Powerful story, but not a true one
Senator and Police Union Use a Widow's False Memory to Stir Up Hatred for Imprisoned Man and for Obama Nominee
Maureen Faulkner, widowed as a young wife by the shooting death of her husband, Philadelphia Police Officer Daniel Faulkner, has spent the over 32 years since his death on a crusade, first to have the man convicted of his death, Mumia Abu-Jamal, executed, and then, since the overturning of his death sentence on Constitutional grounds, trying to ensure that he remains a pariah in prison.
She has been assisted in her quest by a labor organization and political lobby, the Fraternal Order of Police, which has helped her to widely publicize her claims, often factually challenged, that Abu-Jamal was fairly tried and found guilty of murder, and that he is, moreover, a monster deserving the worst that the US penal system can dish out.
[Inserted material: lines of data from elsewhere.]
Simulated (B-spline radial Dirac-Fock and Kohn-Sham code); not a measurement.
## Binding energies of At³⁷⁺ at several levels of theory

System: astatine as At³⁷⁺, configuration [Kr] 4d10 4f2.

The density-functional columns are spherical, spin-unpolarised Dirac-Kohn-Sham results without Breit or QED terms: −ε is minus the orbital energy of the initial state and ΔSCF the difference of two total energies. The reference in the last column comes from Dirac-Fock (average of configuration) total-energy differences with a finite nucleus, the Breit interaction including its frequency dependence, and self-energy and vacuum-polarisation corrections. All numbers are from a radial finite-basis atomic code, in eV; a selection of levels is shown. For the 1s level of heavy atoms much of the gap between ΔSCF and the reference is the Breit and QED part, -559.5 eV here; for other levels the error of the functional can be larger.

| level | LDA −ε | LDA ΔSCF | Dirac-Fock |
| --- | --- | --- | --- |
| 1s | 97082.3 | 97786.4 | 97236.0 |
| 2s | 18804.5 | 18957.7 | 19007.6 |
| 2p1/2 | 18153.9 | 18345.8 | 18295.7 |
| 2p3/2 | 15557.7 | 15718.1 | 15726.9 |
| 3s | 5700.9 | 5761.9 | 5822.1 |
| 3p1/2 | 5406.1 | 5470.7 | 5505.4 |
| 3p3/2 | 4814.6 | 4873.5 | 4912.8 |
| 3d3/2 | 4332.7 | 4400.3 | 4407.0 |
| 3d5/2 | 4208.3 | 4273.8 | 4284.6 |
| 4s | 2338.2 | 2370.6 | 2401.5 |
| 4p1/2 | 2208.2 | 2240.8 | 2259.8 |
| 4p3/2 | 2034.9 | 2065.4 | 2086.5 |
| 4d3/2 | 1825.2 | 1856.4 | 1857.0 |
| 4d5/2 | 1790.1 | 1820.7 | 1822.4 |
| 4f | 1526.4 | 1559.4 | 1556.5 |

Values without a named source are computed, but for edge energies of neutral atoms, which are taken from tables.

One of the FOP's favorite claims in that campaign of vilification is a story that the widow Faulkner also tells at every opportunity, namely that during the early days of the 1982 murder trial, when the prosecutor held up the slain officer's bloody shirt to display the bullet holes in it, Abu-Jamal, seated at the defense table, turned around and "smiled at me."
It is, to be sure, a disturbing image.
It is also not possible to have occurred.
As I discovered in reviewing the trial transcripts of that day (Commonwealth of PA v. Mumia Abu Jamal, June 26, 1982), and later reported in my book on the case (Killing Time: An Investigation into the Death Penalty Case of Mumia Abu-Jamal, Common Courage Press, 2003), Abu-Jamal had been removed by Judge Albert Sabo from the courtroom at the start of the day before the presentation of evidence, and was not returned to the courtroom until well after the shirt had been displayed to the jury.
The first time Faulkner told that story portraying a cruel and uncaring killer smiling at her pain was during an interview by a reporter writing a feature on the case in the Washington Post, titled "Condemned to Silence? Does a Man Lose His Right to Write if he Kills a Cop? A Widow Says Yes," which ran on May 18, 1995.
Now it's possible that Faulkner, 13 years after the trial and 13 years into her campaign of vengeance for her loss, may have imagined the scene. Such things are common. As Jerry Lembcke has documented in his book Spitting Image, although there is not one newspaper photo showing Anti-Vietnam War protesters spitting on a returning soldier from that decade-long conflict, thousands of veterans of the Indochina War claim, with evident sincerity, that they were spat on, often in situations that could not have occurred, such as returning to a civilian airfield (soldiers were flown home in commercial planes but always landed at military airfields, where no protesters could have been present to expectorate on them).